I agree with you that there is some comfort in the Pisan cantos, and some kind of wispish meloncholy elevating beauty in the Drafts and Fragments--and I have been compelled into admitting that different people find their comforts in different ways--but the Cavalcanti translation? The Tuscan intellectualized version of courtly love, of fin amours? Man, that would be cold and confusing comfort for me. Cavalcanti and to some degree, his friend Dante approach love in much the same way that Pound suggests his Mauberly approaches work--from the vantage of pure aesthetics--so that they pass by, "inconscient, full gaze," the women whom they would adore.
But thank-you for a reply--and I gladly admit that in many ways, each of us finds a different Cantos.

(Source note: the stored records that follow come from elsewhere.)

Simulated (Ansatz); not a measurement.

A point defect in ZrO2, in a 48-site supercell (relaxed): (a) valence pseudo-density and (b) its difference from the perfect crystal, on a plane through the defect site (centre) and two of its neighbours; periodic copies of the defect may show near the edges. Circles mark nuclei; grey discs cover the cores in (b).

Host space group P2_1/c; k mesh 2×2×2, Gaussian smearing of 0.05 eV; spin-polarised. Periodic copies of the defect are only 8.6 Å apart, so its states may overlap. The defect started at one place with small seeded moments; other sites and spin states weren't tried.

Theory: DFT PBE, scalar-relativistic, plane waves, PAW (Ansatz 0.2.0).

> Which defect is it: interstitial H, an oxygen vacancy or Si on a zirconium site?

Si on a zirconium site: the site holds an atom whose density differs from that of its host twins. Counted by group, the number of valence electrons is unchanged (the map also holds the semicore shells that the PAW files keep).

>>> Eric Wagner <[log in to unmask]> 08/27 1:00 PM >>>
In a message dated 8/25/99 6:41:01 AM Pacific Daylight Time,
[log in to unmask] writes:
<< I wonder if Pound would see his Cantos as a work to comfort during those
certain times late in the night, far from home? I think Frost's work might
serve this end, but the Cantos is primarily a working text, not a comforting
one. (not to say that it does not possess comforting moments, or lyrical,
Where is this quality in the Cantos that most provides the comfort of
which you write? Serious question.
I think Pound intended the Cantos to delight, teach and move. I certainly
have found a great deal of comfort from it, especially from the Cavalcanti
translation, Canto 45, the Pisan Cantos and the Drafts and Fragments.